Last week, Stone was brought out to meet with the media for the first time and told an incredible tale of an incredible life in an incredible way, spilling it through what he says he’s been told is a soft and soothing voice, speaking with a touch of an Australian accent, and, quite honestly, using words in an athletic interview that you never hear, even in a post-game session after a Harvard-Yale game.
He referred to himself as an “accidental diminisher”, tossing in such words as “commonalities”, “esoteric”, “regurgitate” and “manipulative”
His flight was more of a plight than anyone would imagine, and it’s a story worth studying for, you see, when asked why he left Australia on his own at the tender age of 15, he answered:
“I came over because I wanted to chase a dream,” Stone said. “I wanted to chase something. That’s the primal thing about human existence. We want to go after something. When you’re determined, you don’t look back.”
So let us begin our journey into Jayden Stone and begin it with that day when he was 15 when he approached his mother to tell her that he had decided to leave on this wild American adventure.
Coming to America
“I told my mom literally two days before or something like that, ‘I’m going to America. I’m getting the ticket, and I probably won’t be seeing you for a long time.’ She was a bit sad. My sister, too, was a bit incongruent with the whole idea of me leaving. They still think I was too young to leave, which, I probably agree, but it worked out in the end because I’m here.”
The trip was insane.
“When I first came, it was like a 27-hour flight. It was six hours from Perth to Sydney, then 16 hours from Sydney to LA. Then I had to go to Alabama, so it was LA to North Carolina and then North Carolina to Alabama: he said, remembering thinking “‘Man, I’m stuck here.’ I was here for five years before I went home.”
Think of it, alone as a teenager in America.
“It was like ‘What’s going on here?’” he said. “It all comes down to the commonalities and addressing the differences and trying to amend those into strengths and being personable with people. It’s getting to think I know what makes him tick and what doesn’t. I know how to talk to him, I know how to address him and what sets him off and what gaslights him. Psychology is moreso lending an ear when needed,” Stone, a psychology major, said.
“It’s like sitting back and I don’t want to assert myself. I’m kind of an accidental diminisher, as they call it. I don’t want to set myself up as an expert, just sit back and listen to what people are saying and kind of regurgitate whatever they told me and spit it back to them in a positive manner.
“I’m not being manipulative, but I’m being aware of the relationships I have and try to grow with guys.”
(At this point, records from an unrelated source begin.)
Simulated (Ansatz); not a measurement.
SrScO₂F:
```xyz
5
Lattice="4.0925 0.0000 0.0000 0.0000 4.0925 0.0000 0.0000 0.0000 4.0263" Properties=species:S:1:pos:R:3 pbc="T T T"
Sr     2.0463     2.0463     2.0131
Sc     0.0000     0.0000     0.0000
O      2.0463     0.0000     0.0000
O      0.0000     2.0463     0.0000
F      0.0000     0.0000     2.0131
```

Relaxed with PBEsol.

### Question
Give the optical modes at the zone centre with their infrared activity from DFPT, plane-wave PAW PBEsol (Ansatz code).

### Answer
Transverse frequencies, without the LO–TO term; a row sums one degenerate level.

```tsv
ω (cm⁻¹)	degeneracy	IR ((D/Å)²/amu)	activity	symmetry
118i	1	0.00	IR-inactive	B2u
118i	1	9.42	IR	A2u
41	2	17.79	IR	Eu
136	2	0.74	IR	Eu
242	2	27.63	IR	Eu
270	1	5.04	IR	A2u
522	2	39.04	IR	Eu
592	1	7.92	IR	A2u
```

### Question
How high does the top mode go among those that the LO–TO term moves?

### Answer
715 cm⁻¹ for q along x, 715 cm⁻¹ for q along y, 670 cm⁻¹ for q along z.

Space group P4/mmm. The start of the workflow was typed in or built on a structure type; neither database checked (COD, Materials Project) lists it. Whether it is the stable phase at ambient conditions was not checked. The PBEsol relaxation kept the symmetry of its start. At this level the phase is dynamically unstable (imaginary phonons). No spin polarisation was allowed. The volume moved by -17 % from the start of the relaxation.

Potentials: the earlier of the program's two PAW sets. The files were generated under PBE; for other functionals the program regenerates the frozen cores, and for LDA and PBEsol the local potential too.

Five years is a long time to be a long way from home, and Stone admits that he misses his mother, who brought him and his sister up.
“Sometimes I go home and call my mom and say, ‘Mom, this is crazy.’ I’m so humbled by being here because the guys are so great. The exceptional ability of the guys is just amazing,” he said.
“I really miss my family. I talk to my mom, [At home] I go on walks with grandma, because my grandma and my mom raised me. My lifestyle is really different. I don’t like going out. I’ll go to the movies with them. I still was going to movies with my mom, holding hands … that’s just what we do.
“Coming to America, it’s like anything, it’s left some pit holes in my life and also brought some amazing stories I could ever imagine that I can share with my children.”
He had to figure it all out and was far too young to really understand it, yet if nothing else he is adaptive.
“When I moved here. I was living independently. I didn’t have a lot of people to talk to. There was a lot of self-regulating. I had to learn how to talk to myself — not like a creep — but I had to verbalize things.
“I didn’t have a father or my mother,” he continued. “There was no one after a game saying ‘OK, keep your head up.’ I couldn’t say I had nothing to do today. How do I still be productive without being idle? I’d think ‘OK, you need to pray today. You need to do something.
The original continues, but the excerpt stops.